Regarding Muslims: From Slavery to Post-Apartheid by Gabeba Baderoon
01 Jun 2014
How do Muslims fit into South Africa’s well-known narratives of colonialism, apartheid and post-apartheid?
South Africa is notorious for apartheid, but this system of institutionalised racism was first shaped by 176 years of slavery and its brutality. Slaves from East Africa, India and South-East Asia, many of whom were Muslim, constituted the majority of the population of the initial Cape Colony.
Regarding Muslims argues that the 350-year archive of images documenting Muslims in South Africa is central to understanding the development of concepts of race, sexuality and belonging. Baderoon explores an extensive repertoire of picturesque Muslim figures in South African popular culture, a set of images whose instability is revealed when more disquieting images burst into prominence during moments of crisis.
Popular culture, visual art, jokes, bodily practices, oral narratives and rich seams of literature reveal the complexity and subtlety of contributions brought to the South African narrative by Muslims, especially in the post-apartheid period, in which artists and writers reclaim and subvert the gaze, and opt for intricacy and open-endedness as alternatives to the themes of extremism and alienation that dominate Western portrayals of Muslims.
Carefully researched, intimate and devastating by turns, Regarding Muslims analyses the role of Muslims from South Africa’s founding moments to the contemporary period, and points to the resonance of this analysis for other communities across the globe.

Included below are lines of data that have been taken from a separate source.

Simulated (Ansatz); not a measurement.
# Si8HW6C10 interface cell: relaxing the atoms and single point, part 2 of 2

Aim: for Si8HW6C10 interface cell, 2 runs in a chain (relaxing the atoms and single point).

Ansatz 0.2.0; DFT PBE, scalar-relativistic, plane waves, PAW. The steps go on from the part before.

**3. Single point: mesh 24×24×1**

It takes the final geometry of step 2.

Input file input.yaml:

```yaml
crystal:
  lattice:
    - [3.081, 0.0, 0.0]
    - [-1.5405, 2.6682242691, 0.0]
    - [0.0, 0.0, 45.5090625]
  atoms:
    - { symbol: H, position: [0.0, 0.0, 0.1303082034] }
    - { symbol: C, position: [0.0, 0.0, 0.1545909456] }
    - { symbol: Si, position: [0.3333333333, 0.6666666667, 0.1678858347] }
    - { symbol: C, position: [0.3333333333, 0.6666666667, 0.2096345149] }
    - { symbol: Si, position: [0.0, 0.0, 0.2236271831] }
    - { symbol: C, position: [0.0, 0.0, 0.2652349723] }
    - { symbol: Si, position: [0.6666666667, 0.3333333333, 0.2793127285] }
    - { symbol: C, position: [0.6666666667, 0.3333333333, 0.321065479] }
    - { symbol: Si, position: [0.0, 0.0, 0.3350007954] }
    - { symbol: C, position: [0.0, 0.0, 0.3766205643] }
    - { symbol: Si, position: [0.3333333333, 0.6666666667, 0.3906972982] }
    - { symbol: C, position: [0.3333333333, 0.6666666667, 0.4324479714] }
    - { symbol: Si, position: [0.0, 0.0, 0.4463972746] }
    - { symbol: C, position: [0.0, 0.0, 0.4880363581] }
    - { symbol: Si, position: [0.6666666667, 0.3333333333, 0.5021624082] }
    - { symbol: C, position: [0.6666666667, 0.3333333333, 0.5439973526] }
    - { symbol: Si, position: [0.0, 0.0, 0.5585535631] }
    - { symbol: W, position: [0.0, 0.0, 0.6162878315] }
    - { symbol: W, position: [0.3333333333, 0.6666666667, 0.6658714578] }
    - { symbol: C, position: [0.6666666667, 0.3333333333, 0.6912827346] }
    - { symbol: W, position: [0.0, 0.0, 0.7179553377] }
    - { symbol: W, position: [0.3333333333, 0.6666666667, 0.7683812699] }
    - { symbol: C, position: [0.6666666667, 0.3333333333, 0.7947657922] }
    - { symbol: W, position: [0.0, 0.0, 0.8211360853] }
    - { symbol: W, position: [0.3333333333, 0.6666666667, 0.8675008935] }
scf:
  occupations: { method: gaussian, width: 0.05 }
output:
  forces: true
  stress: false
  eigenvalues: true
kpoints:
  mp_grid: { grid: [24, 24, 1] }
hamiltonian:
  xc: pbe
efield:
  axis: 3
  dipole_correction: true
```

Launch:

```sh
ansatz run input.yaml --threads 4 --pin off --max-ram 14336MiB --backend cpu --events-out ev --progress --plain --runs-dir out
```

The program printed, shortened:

Date of Publication: June 2014
ISBN: 978-1-86814-769-4
Publisher: Wits University Press
Reviews: “Drawing on the by now extensive scholarship on slavery at the Cape, Gabeba Baderoon guides us through the labyrinth of racial and cultural stereotyping which for centuries minimised Islam and obscured Muslims as actors in South African history. Intellectually sophisticated in its explorations of material culture, of iconography, and of media rhetoric, yet lively in style and engagingly personal in presentation, Regarding Muslims is a welcome contribution to the larger revisionist project under way in South Africa.” – JM Coetzee, Nobel Laureate for Literature, 2003.
“This is the book we have all been waiting for – Baderoon mainstreams Islam in South African cultural history and produces a dazzling array of re-readings and re-alignments. This deeply original book inserts Islamicate intellectual traditions back into South African public life and makes us re-envision both. Written with the lucidity and imagination of a poet, this book helps us appreciate the multiple inheritances of South Africa and the intellectual riches that result from taking these seriously.” – Isabel Hofmeyr, Professor of African Literature at the University of Witwatersrand, Johannesburg and Visiting Global Distinguished Professor, New York University.
“Casting an incisive if unsettling analytical eye on the representations of Muslims in South Africa, Gabeba Baderoon’s Regarding Muslims is an extraordinary book. Baderoon starkly reveals the intersecting forms of public and intimate violence defining colonial slave history. This innovative work of interdisciplinary analyses contributes significantly to broader debates in postcolonial scholarship, adding nuanced and textured insights into questions of race, slavery, sexuality, religion and representation drawn from the South African context. Regarding Muslims is a pioneering work of enormous intellectual creativity.” – Sa’diyya Shaikh, Associate Professor of Religious Studies at the University of Cape Town and author of Sufi Narratives of Intimacy: Ibn ‘Arabi, Gender, and Sexuality.